Bug 726714

Summary: Metric template creation generates NPE (null pointer exception)
Product: [Other] RHQ Project Reporter: Jay Shaughnessy <jshaughn>
Component: Core ServerAssignee: Jay Shaughnessy <jshaughn>
Status: CLOSED CURRENTRELEASE QA Contact: Mike Foley <mfoley>
Severity: high Docs Contact:
Priority: medium    
Version: 3.0.1CC: hrupp, skondkar
Target Milestone: ---   
Target Release: ---   
Hardware: All   
OS: All   
Whiteboard:
Fixed In Version: 4.1 Doc Type: Bug Fix
Doc Text:
Story Points: ---
Clone Of:
: 728641 (view as bug list) Environment:
Last Closed: 2012-02-07 19:20:08 UTC Type: ---
Regression: --- Mount Type: ---
Documentation: --- CRM:
Verified Versions: Category: ---
oVirt Team: --- RHEL 7.3 requirements from Atomic Host:
Cloudforms Team: --- Target Upstream Version:
Bug Depends On:    
Bug Blocks: 728641    
Attachments:
Description Flags
the full stack none

Description Jay Shaughnessy 2011-07-29 15:16:40 UTC
Created attachment 515898 [details]
the full stack

Making a metric template change, including the existing inventory, can cause Server NPEs and a failed update.

To recreate:
1) Import RHQ Agent resource
2) Uninventory RHQ Agent resource
3) Re-Import RHQ Agent resource
4) Try to make a metric template change

try setting the Agent-Server Cloxk Difference schedule to 29 minutes

This will generate:

10:45:01,362 ERROR [MeasurementScheduleManagerBean] Error updating measurement definitions:
java.lang.NullPointerException
        at org.rhq.enterprise.server.measurement.MeasurementScheduleManagerBean.sendUpdatedSchedulesToAgent(MeasurementScheduleManagerBean.java:830)
        at org.rhq.enterprise.server.measurement.MeasurementScheduleManagerBean.modifyDefaultCollectionIntervalForMeasurementDefinitions(MeasurementScheduleManagerBean.java:513)
        at org.rhq.enterprise.server.measurement.MeasurementScheduleManagerBean.modifyDefaultCollectionIntervalForMeasurementDefinitions(MeasurementScheduleManagerBean.java:374)
        at org.rhq.enterprise.server.measurement.MeasurementScheduleManagerBean.updateDefaultCollectionIntervalForMeasurementDefinitions(MeasurementScheduleManagerBean.java:341)

(full stack attached)

Comment 1 Jay Shaughnessy 2011-07-29 16:26:54 UTC
This happens when there is a resource behind-the-scenes, either in an uninventoried or deleted state.

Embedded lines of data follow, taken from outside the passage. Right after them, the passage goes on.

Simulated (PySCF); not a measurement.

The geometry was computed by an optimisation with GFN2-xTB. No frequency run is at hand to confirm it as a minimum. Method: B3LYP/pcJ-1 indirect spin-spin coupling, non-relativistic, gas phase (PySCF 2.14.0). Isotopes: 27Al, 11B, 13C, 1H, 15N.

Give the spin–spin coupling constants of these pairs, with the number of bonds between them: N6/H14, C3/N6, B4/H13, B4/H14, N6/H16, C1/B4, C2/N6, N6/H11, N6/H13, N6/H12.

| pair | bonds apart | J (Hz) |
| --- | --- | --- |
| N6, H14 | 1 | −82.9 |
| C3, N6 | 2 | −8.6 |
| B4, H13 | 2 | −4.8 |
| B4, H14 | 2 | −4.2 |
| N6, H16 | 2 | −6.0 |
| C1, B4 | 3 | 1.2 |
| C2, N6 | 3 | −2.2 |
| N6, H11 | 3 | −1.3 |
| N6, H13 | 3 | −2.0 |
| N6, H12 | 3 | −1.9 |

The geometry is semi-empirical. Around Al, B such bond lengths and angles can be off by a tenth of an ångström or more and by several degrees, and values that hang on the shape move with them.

For uninventoried resources the problem should go away when the 
out-of-band uninventorying is actually performed. 

*** !!! Test Note : Recreation Step update !!! ***

In the recreation steps the problem will only be recreated during a
potentially brief period between the uninventory request from the
gui and the actual server-side uninventory is performed.

Step 3 is actually unnecessary. And you must execute step 4 quickly.



There may be other scenarios but I haven't been able to identify them.
I thought a deleted (delete, not uninventory) may cause the same
problem in a more persistent way, but that did not pan out. Or,
perhaps if agents are down.  Regardless, the fix should take care of
any situation like this.

Comment 2 Jay Shaughnessy 2011-07-29 17:42:34 UTC
master commit e4e340d418889e7a8972c421fe002a84ff2aa187

Comment 3 Sunil Kondkar 2011-08-01 10:02:22 UTC
Verified on build#231 (Version: 4.1.0-SNAPSHOT Build Number: c4a82bc)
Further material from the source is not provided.